I need help optimizing a custom TensorFlow model. I have a 40GB ZLIB compressed .TFRecords file containing my training data. Each sample consists of two 384x512x3 images and a 384x512x2 vector field. I am loading my data as follows:
num_threads = 16
reader_kwargs = {'options': tf.python_io.TFRecordOptions(tf.python_io.TFRecordCompressionType.ZLIB)}
data_provider = slim.dataset_data_provider.DatasetDataProvider(
dataset,
num_readers=num_threads,
reader_kwargs=reader_kwargs)
image_a, image_b, flow = data_provider.get(['image_a', 'image_b', 'flow'])
image_as, image_bs, flows = tf.train.batch(
[image_a, image_b, flow],
batch_size=dataset_config['BATCH_SIZE'], # 8
capacity=dataset_config['BATCH_SIZE'] * 10,
num_threads=num_threads,
allow_smaller_final_batch=False)
However, I am only getting about 0.25 to 0.30 global steps / second. (SLOW!)
Here is my TensorBoard dash for the parallel reader. It is at 99%-100% consistently.
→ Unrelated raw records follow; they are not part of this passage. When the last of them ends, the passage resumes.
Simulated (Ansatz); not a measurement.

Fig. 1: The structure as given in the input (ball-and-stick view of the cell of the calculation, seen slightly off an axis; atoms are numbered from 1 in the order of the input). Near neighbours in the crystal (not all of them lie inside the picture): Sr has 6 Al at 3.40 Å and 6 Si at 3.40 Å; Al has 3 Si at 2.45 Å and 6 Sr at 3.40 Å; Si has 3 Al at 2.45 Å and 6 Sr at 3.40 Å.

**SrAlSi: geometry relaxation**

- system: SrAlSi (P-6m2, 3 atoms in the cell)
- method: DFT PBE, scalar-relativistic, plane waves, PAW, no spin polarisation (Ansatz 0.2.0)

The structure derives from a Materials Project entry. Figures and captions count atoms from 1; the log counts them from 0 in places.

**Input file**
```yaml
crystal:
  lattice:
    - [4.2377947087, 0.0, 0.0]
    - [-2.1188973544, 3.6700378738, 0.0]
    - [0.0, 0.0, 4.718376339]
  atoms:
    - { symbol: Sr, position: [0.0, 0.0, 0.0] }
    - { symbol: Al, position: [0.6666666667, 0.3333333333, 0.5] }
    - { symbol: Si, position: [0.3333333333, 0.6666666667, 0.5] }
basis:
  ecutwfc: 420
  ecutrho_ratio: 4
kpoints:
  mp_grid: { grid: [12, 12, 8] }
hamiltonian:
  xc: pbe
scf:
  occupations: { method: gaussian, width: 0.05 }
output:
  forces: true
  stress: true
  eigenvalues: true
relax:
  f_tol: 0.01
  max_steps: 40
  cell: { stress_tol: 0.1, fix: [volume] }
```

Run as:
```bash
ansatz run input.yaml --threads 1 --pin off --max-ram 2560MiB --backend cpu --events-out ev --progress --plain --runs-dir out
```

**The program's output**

I plotted my GPU usage over time (% per sec). It looks data starved, but I'm not sure how to fix this. I've tried increasing/decreasing the number of threads but it doesn't seem to make a difference. I am training on an NVIDIA K80 GPU with 4 CPUs and 61GB of RAM.
How can I make this train faster?